Review: Halloween

The horror gods are smiling upon us because it is October and yes we actually have a Halloween film in theaters and even more importantly we have a GOOD Halloween movie in theaters. Not since 1989 has a Michael Myers film been released IN October, I would say 1995’s the Curse of Michael Myers deserves some credit as it was released at the very end of September in ’95, but even still, that is a LONG time. So yes, this is a big deal, Michael Myers is back, in October, in a good Halloween film. You know what, let’s not even call it good, because this is easily a GREAT Halloween film. I won’t really get into the plot of the film because if you are reading this you have probably already seen the film and or the trailers. I will talk about why this movie worked for me though. 

Director David Gordon Green and his co-writer Danny McBride on the set of “Halloween.” Jamie Lee Curtis returns to her iconic role as Laurie Strode, who comes to her final confrontation with Michael Myers, the masked figure who has haunted her since she narrowly escaped his killing spree on Halloween night four decades ago.

There was a great deal of skepticism from many people when it was revealed a new Halloween film was in going into production, especially when it was revealed that Danny McBride and David Gordon Green would be writing, producing and directing respectively. I can understand why some horror fans were concerned if they were not familiar with his work, I however was excited because I was a huge fan of his two HBO series Eastbound and Down and Vice Principals, the latter of which Green was involved in. Both series are hilarious comedies on the surface but look a little deeper and they are both great examples of stellar writing and character studies. So I just knew that these guys had the talent to do great things, and if Blumhouse and Trancas were taking their pitch of a Halloween movie seriously, then you know it had to be something worthwhile. Blumhouse’s inclusion along with the shocking revelation that the master John Carpenter himself  was getting involved were added eyebrow raising developments that just gave me all the info I needed to get my hopes up that this could be the Halloween film I have been hoping for for years. As you may have surmised by the opening paragraph Halloween (2018) IS that film.

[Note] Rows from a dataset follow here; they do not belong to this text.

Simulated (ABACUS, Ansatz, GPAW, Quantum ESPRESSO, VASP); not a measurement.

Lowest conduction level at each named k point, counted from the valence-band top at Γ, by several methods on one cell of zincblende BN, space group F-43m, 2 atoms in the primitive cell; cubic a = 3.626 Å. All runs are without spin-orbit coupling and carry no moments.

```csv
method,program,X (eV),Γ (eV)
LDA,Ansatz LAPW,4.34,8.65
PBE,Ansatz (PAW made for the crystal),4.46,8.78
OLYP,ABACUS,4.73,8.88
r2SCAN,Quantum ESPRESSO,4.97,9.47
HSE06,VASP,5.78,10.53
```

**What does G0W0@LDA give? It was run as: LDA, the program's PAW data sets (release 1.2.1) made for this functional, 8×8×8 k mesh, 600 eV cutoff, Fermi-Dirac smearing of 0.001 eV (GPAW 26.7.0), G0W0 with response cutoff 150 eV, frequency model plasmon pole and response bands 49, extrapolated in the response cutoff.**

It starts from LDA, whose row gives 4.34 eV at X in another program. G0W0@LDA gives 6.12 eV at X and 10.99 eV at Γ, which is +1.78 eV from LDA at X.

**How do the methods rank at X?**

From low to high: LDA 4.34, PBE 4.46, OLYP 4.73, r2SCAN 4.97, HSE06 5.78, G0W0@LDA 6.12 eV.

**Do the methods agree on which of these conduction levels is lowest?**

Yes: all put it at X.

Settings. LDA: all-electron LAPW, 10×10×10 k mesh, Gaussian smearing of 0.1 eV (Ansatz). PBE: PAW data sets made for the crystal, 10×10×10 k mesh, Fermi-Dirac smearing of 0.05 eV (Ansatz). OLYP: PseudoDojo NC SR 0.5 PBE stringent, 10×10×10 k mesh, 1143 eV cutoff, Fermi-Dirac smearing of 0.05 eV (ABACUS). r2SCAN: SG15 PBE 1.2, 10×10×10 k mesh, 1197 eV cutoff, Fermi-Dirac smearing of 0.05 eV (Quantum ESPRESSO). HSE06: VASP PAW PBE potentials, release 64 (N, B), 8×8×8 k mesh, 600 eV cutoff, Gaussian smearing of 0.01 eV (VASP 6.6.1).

The original Halloween is obviously one of the greatest horror films ever made and has always been among my favorite films overall. The series has a special place in my heart as it does most other horror fans. Having said that the series as a whole is also a very entertaining mess with more bad films than good ones. Each film (part 2 aside) features a Michael that just doesn’t quite feel right. Whether it’s part 4’s stiff and robotic Michael, the silly multiple mask fiasco of H20, and those in between, it always to me felt like a bootleg Michael. Sure I enjoy those movies on different levels, but they never feel like the real Michael Myers. That is where Halloween 2018 shines for me, THIS is Michael Myers as he should be through and through. It feels like Michael from the original with a bit more anger and purpose and I mean this in the best way possible.

The new Halloween effectively wipes out all the sequels including the previous sequel to do that H20, and picks up 40 years after the original. Jamie Lee Curtis is back as Laurie Strode and as most of you must know by now she is in full on survivalist mode and this works really well. Curtis seems to be reinvigorated playing Laurie again and having a great time while doing so. She is brave, vulnerable, terrified, traumatized and determined all at once. It is really cool to see her back this way and I think audiences will enjoy her performance. I won’t get too much into plot details or other characters other than saying everyone in the film does well with the exception of one character that felt a bit off, but I particularly like Laurie’s immediate family played by Judy Greer, Toby Huss and Andi Matichak. There are also a few side characters who really steal the show as well and you will know them when you hear them. So I don’t want it to seem like I am glossing over Jamie Lee’s importance to the story or the film, because this is a Laurie Strode story for better or for worse. Jamie Lee is fantastic in the film, truly and I am totally cool with her coming back and being the focus if that’s what it took to get this movie done right and help it to become the monster I hope and pray that it is. For me though as much as I love Laurie Strode and Jamie Lee, a Myers movie is only as good as it’s portrayal of Michael.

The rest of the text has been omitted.